At this stage I can funnel it into whatever build of Bushido I'm currently turning to spaghetti:

The next step, of course, is to update my work on the critters and cities that will be populating such wilderness.

2^16

NOTE: If you have trouble loading the page below, click "Main" up top, it should load the whole page correctly.

Been awhile...

As usual, the Here Be Dragons application is available for download.

Hopefully I'll have more to show soon, on many fronts.

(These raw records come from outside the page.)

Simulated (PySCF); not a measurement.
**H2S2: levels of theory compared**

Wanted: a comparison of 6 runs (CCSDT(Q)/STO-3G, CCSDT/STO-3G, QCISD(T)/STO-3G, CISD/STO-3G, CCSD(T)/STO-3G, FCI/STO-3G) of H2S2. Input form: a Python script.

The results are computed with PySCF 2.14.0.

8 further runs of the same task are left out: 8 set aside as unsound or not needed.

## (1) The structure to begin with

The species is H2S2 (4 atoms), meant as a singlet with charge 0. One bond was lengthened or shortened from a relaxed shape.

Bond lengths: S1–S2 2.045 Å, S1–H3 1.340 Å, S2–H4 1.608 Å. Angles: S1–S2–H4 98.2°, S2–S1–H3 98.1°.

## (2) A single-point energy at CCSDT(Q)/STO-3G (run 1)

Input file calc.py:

Aside from a rather interesting day job, I've been working on strengthing the codebase (with some help from a few other folks) for 'Dragons and its kin. I've also been trying to relearn the quirks of pixel art and spritemaking, learning more and more about matrix projections and other 3D math, exploring the form of the first-person walkthrough, using crayons for the first time in what must be 10 years-If you think that this is all towards one project, your crazy, and if you think that they're for disparate ones, you're even crazier.

For the moment, I've compiled what I call "The Book of Permutations". Click on the applet and use the arrows to navigate:

That said, I'm not quite sure if this qualifies as the specific mathematical definition of the term "permutation". Some of you might liken it to "Every Icon" by John F. Simon, Jr. While the form is almost identical, I ultimately did this for somewhat different reasons. "Every Icon" is basically of a clock,
counting through every combination of a 32X32 bitmap, a process that will likely take several times longer than the projected lifespan of our universe. "Permutations", on the other hand,is more of a reference. Instead of counting through every 32X32 icon, I iterated through every 4X4 bitmap-a feat much more finite, consisting of only 65,536 elements. The totality of these images could easily fit in a book, or on a single image (here is the "index").

To look up (some would say "generate" or even "draw") an image, I find it easiest to work from the bottom up, that portion changes the slowest due to the way I visualize the counting. You can scan the whole book in under a minute, so equating an image to a number, while tricky, can be very fast once you get the hang of it.

The process was rather simple. Count to 65,536 (any power of two could work, although you want one that you can depict as a sqaure or rectangle if you want a nice, solid bitmap), converting the number to binary. Make each "1" black and each "0" white. I am certain this is what Simon did for "Every Icon", and it works here as well. Years ago (before I heard of "Every Icon", I swear!) I had the idea of doing this with an 8X8 grid, the standard size of a small icon. This would end of being an emormous 2^64 images. What actually brought me to this number were a few fables and other oddities. The I Ching has 64 trigrams, for instance. Legend has it that the inventor of Chess
requested as a reward 1 coin (or grain) on the first square, 2 on the next, 4 after that, until all 64 squares were accounted for. Incidentally, he was beheaded. The other story involved the puzzle known as the Towers of Hanoi. A series of discs must be changed according to a recursive system (at least that's the most efficient way to do it). For n discs, the minimal number of moves to complete the puzzle is (2^n - 1) moves. The story has a divine Tower consisting of (that's right) 64 discs, and upon its completion the world will end. Any student of combinatorics
will probably think the Tower is something of an optimisitic projection-last count the Sun is expected to last another 5 billion years or so. Even if the discs were moved at rates of one a second, the Tower would take much, much longer than that to complete. Still, 2^64 pops in a lot of "big number" myths.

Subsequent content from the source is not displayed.